Germany passes measure to outlaw match-fixing

Germany passes measure to outlaw match-fixing

Tuesday, March 14, 2017 Posted by Scott Longley
Three-year jail terms for those found guilty of corruption

Germany has won praise from betting integrity groups for confronting the issue of match-fixing head on passing new legislation that outlaws the practice and sets stiff penalties for anyone found guilty of attempting to unlawfully influence an event.

Late last week the Bundestag in Berlin passed a bill which criminalises match-fixing and sets out jail terms of up to three years for any player, coach or match official found guilty of manipulating results for betting purposes.

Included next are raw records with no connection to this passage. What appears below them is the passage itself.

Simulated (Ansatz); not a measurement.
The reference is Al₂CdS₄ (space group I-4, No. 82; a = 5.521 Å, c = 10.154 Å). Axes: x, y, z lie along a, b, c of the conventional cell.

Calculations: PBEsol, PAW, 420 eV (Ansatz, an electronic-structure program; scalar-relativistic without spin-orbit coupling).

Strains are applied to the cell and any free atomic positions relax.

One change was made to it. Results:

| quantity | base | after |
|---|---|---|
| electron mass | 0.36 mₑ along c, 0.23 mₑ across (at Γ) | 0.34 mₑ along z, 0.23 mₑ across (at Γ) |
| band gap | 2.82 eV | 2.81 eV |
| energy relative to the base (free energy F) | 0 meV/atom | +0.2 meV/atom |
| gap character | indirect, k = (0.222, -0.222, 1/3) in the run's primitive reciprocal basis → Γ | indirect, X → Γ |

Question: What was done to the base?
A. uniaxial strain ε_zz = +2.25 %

In a statement to the press, German justice minister Heiko Maas said: “Because other measures have not worked, we have to confront such methods with the instruments available through criminal law. In this way we will ensure that sports stand only for that which makes them so special; integrity and fair competition.”

DFL president Reinhard Rauball added that the new law was “an important building block” in the effort to protect the integrity of sports. “Football too will continue to do everything it can to combat betting fraud and match fixing,” he added.

The legislative progress was applauded Andreas Krannich, managing director of integrity services at Sportradar, who was hopeful the German move might act as an example to other countries which are yet to put in place laws against match-fixing. “Sadly, there are too many countries that still don’t have such specific legislation in place, so I hope that this development will serve as an example across Europe and beyond,” he told

He added that Sportradar had a long history working with the German football association (DFB) and DFL (the company that owns the Bundesliga) on integrity measures and that a legal framework was a welcome addition to the defences against corruption in sport.

“Alongside credible monitoring, bespoke education workshops and intelligence insights, robust and clear legislation is a key component in any country’s defences,” he added. “We look forward to working with our existing partners and the wider German stakeholder groups to help bring the power of this new legislation to bear.”

The passing of the law was also applauded by Khalid Ali, secretary general of the sports-betting integrity association ESSA, although he added that in an ideal world the German government would have moved to end the impasse over the regulation of online gambling in the country.

“Any move to punish match-fixers is a welcome development for betting operators who are the intended victims of betting related fraud in sport,” he said. “It is, however, vital that the German authorities also establish a modern licensing and regulatory system for betting, which brings all of the major operators within its network and facilitates partnership working and the exchange of information that is crucial to identifying and punishing such corruption.”

Separately, reports suggest the German regional prime ministers plan to announce their latest moves with regard to the Interstate Treaty on Gambling later this week. It is thought that amendments to the Treaty as proposed will see 35 operators granted a sports-betting licence valid for one year from the 1 January next year. The treaty would keep the ban on casino operations.

Totally Gaming says: As is clear, the way to confront corruption in sport is to tackle it head on and legislative means are certainly an important element alongside the host of integrity tools and measures that can also be brought to bear. Fully regulated gambling markets are also a vial piece of the jigsaw, hence it would be a welcome adjunct to the match-fixing law if there was some progress on the regulation of the German online market.